I’ve traveled to a lot of safe places. I’ve also traveled to places that didn’t exactly have the best reputations, but whenever possible, I prefer to stay in private homes listed on Airbnb.

I’ve been using Airbnb for five years now and have never once had a bad experience. Sure, Airbnb horror stories seem to circulate mainstream news sources; however, maybe hotels are just better at covering up the bad stories related to them.

Here’s my hotel horror story:

This October I married the love of my life and traveled to Malta, Sicily, and Rome for our honeymoon. Instead of using Airbnbs (my normal style of travel), we opted to stay in hotels because of the convenience, daily room cleaners, and the overall amenities that four and five star hotels offer honeymooners.

The start of the honeymoon was great: From swimming in the Mediterranean, to eating the daily catch fish every night, to visiting the historic sites of Malta and Sicily, we couldn’t have asked for a better situation.

Long story, short: After a day out exploring the beautiful markets and churches of Palermo, the capital city of Sicily, we came back to our cleaned room to relax. Nothing seemed out of place…until my wife started to get ready for dinner and was deciding what jewelry to wear.

As the daughter of jewelry store owners (which is a nice benefit for a son-in-law), my wife has a handful of very nice pieces of jewelry. She can also sometimes think things are missing—even when they’re not. This time, however, things were different.

As we looked through pocket after pocket, nothing turned up. Did we just misplace a few pieces? Or could her jewelry have been stolen?

We knew for sure that the items were stolen when we found an empty necklace box that was (supposed to be) containing a silver necklace purchased for my mother-in-law. The box was empty but carefully re-wrapped and placed back in my wife’s bag in hopes that she wouldn’t notice.

All in all, about 15 pieces of jewelry were stolen from a pocket in her backpack. While most were costume jewelry, there were a few items that were significantly more valuable and well worth making a fuss over.

We spent the next hours reporting the robbery to the hotel staff (who could not believe their employees would do such a thing) followed by a several hour visit to the police and investigator’s office sharing our story back and forth via Google Translate and searching Facebook for photos of the missing jewelry.

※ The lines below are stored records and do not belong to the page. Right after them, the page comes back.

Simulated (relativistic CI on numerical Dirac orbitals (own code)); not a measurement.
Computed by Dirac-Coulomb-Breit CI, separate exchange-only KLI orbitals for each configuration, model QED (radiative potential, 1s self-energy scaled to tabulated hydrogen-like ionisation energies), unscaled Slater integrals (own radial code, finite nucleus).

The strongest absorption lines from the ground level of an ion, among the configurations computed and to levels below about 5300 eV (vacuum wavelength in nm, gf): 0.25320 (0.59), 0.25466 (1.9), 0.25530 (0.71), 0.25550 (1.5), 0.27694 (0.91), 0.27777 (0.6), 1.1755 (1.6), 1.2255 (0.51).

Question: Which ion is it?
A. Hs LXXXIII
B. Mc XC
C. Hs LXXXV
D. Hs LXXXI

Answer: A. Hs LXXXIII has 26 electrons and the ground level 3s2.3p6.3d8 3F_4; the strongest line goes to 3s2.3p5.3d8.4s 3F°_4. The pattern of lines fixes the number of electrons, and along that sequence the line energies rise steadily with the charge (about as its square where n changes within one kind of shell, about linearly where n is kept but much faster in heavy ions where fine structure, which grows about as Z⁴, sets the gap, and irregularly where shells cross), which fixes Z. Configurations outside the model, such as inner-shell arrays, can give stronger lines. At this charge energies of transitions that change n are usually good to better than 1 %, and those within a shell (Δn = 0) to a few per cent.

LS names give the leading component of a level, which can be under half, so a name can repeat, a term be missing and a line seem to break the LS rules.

The investigators seemed to take the matter quite seriously, sending four investigators to the hotel that night and again the following day. The next morning was spent in a lawyer’s office trying to figure out our options for recovering my wife’s belongings either physically or monetarily.

To say the least, it was not the ideal setting for a honeymoon.

 

Being in the vacation rental business, I’m certainly biased towards the use and promotion of vacation rentals and Airbnbs, but I hope that our story can help others realize some of the other benefits of participating in the sharing economy. Never before had I realized that staying in an Airbnb may in fact be safer than staying in a hotel—mainly because of privacy. When you stay in an Airbnb, you don’t have staff regularly coming in and out of your room (which ironically was one of the reasons we chose to use hotels this time).

If you’ve ever been robbed before, I’m sure you understand the violation you feel when you realize other people have gone through your things. And as much as I love the sharing economy, I love not sharing my family’s belongings with thieves.